Unfinished Business

by Mary Shipp Bartlett

A student and her professor meet for lunch one day after an art history class at Chaffey College. The student, Martha Arguello, is the mother of three teenage boys. Once a serious scholar at NYU, she had “stopped out” during the turbulent ’70s to come to California with her mother and siblings. Now, she has returned to community college and is just taking courses she likes; she isn’t focused on a degree.

The professor, a CGU graduate in fine arts, begins to discuss another woman who, she says, didn’t plan to complete her education.”Why wouldn’t a woman invest in herself?” she poses.

Wham. Although the professor is ostensibly referring to someone else, the question goes straight to Martha’s heart. She thinks,”I’ve invested in everybody else, now it’s time to invest in me.”

Jump ahead, three years later, to May 15, 2005. Martha marches down Elm Tree Lawn, the senior member of the Class of 2005, and graduates from Scripps College with honors in both art history and history. Her husband and three sons (now 18, 21, and 23) cheer as she strides across the outdoor stage for her diploma.

This fall, Martha will continue to invest in herself—and in her chosen field—as she enters the Ph.D. program in history at the University of California, Irvine. Her goal is to teach, write, and to do scholarship on the Dominican Republic, Puerto Rico, and Cuba.”This area of the Caribbean is an up-and-coming area of study,” she says. “It’s also an underrepresented area that I believe I can contribute to.” Martha also received offers from Tufts, Brandeis, Connecticut, and Purdue Universities, and well as UC campuses at Santa Cruz, Santa Barbara, and Los Angeles.

Martha discovered her love for art, history, and writing early in life. Born in the Dominican Republic, she joined her parents, who had immigrated earlier to New York City to escape the dictatorship of Trujillo, when she was seven. In Manhattan, she went to a Catholic boarding school and then to Mother Cabrini High School, which remains an all-girls’ school with high academic standards.

From an early age, she was taught art; from elementary school on she started winning medals and her work was shown in local exhibitions. Nearby was the Schomburg Center for Research in Black Culture at the New York Public Library, which fed her interest in history; the center contains the entire collection of Arthur Schomburg, a black Puerto Rican. As a teenager, she recalls that she was very much in tune with the Civil Rights Movement. When Malcolm X was killed, in 1965, it happened at the Audubon Ballroom, five blocks away from her home and the dance hall and meeting place for young people in the community. “I remember the day,” she said.”We were devastated.” In school, she read Malcolm X’s autobiography.

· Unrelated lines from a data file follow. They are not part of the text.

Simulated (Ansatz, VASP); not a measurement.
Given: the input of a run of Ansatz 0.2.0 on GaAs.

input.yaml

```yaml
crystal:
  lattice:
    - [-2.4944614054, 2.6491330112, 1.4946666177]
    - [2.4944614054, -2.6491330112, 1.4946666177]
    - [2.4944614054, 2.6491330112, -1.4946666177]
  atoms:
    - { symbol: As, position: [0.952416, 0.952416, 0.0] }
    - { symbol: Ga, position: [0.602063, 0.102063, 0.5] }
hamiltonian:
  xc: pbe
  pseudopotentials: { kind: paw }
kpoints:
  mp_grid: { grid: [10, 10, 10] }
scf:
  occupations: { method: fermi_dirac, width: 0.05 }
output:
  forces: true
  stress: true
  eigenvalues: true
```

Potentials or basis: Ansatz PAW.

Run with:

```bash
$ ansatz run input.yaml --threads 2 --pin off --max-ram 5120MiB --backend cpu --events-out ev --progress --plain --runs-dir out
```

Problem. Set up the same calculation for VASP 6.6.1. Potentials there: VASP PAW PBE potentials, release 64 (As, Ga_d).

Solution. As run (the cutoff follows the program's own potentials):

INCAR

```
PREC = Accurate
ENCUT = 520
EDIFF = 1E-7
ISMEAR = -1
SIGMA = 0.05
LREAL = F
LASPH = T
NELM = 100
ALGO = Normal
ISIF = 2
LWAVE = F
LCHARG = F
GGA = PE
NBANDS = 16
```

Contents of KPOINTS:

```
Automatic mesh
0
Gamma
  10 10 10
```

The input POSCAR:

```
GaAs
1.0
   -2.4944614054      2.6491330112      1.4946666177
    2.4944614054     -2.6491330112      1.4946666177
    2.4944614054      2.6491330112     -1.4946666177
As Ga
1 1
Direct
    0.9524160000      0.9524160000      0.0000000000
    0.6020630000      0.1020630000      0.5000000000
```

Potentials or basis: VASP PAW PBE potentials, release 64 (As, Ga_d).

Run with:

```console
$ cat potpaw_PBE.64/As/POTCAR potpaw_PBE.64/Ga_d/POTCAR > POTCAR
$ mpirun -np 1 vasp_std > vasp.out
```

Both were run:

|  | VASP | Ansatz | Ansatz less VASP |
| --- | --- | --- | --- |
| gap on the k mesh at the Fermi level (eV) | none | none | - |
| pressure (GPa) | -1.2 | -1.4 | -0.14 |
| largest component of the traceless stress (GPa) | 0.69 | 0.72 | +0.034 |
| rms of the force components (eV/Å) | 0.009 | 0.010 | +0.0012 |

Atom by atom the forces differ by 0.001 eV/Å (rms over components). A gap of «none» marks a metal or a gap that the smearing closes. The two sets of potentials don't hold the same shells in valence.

She developed her own writing. At her graduation from Mother Cabrini, Martha won the English subject award based on her writing skills. It was a proud moment for her and her parents, especially as English was a second language for them all. Her mother and father encouraged her to go to college, and she went to nearby NYU on a scholarship.

Even though Martha did not pursue her formal education for many years after attending NYU, she continued her artistic interests. She also concentrated on being a wife and mother. She had had such a strong art education as a child that she was dismayed when art wasn’t offered at her middle son’s school. She volunteered to step in and teach an after-school program, and was hired on the next year. Several years later, she learned that the art teacher at Saint Mark’s School, in Upland, California, where her children attended, was nearing retirement. She began helping out in that class and eventually took over as art teacher for all the elementary grades; for the past seven years she has taught art there two full days a week, even when attending Scripps full time.

Martha Arguello chose Scripps, after that fateful lunch meeting, after another one of her Chaffey professors urged her to explore The Claremont Colleges. Accepted to both Scripps and Pitzer, Martha found Scripps was the stronger campus in which to pursue art history. She loved the idea of a women’s college with its emphasis on women’s achievement and its supportive environment. Plus, it was beautiful.

But combining college, teaching, and family life has been a tough balancing act for Martha, who credits her family for their enormous support. All three sons will be in college next year, one at Otis College of Art and Design and the other two at Cal State, San Bernardino. “I try to be an example for them,” she says, and adds, with a laugh,”I’m the best student in the house—and they know it.”

Martha also credits her academic success to close relationships with the faculty, both at Scripps and Pomona:”I was lucky to have been mentored by Cindy Forster [associate professor of history]. She was my anchor.”

As for the Scripps students, most of whom are near the ages of her sons, Martha admits to a bit of disconnect at first. But once here, she immediately joined Café Con Leche, then in its founding year. She regularly goes to Candlelight dinners at the Malott Commons to meet people, and has volunteered to teach art for the past three sessions of the Scripps College Summer Academy.

“I make my way,” Martha says. Indeed she does. History has proven that.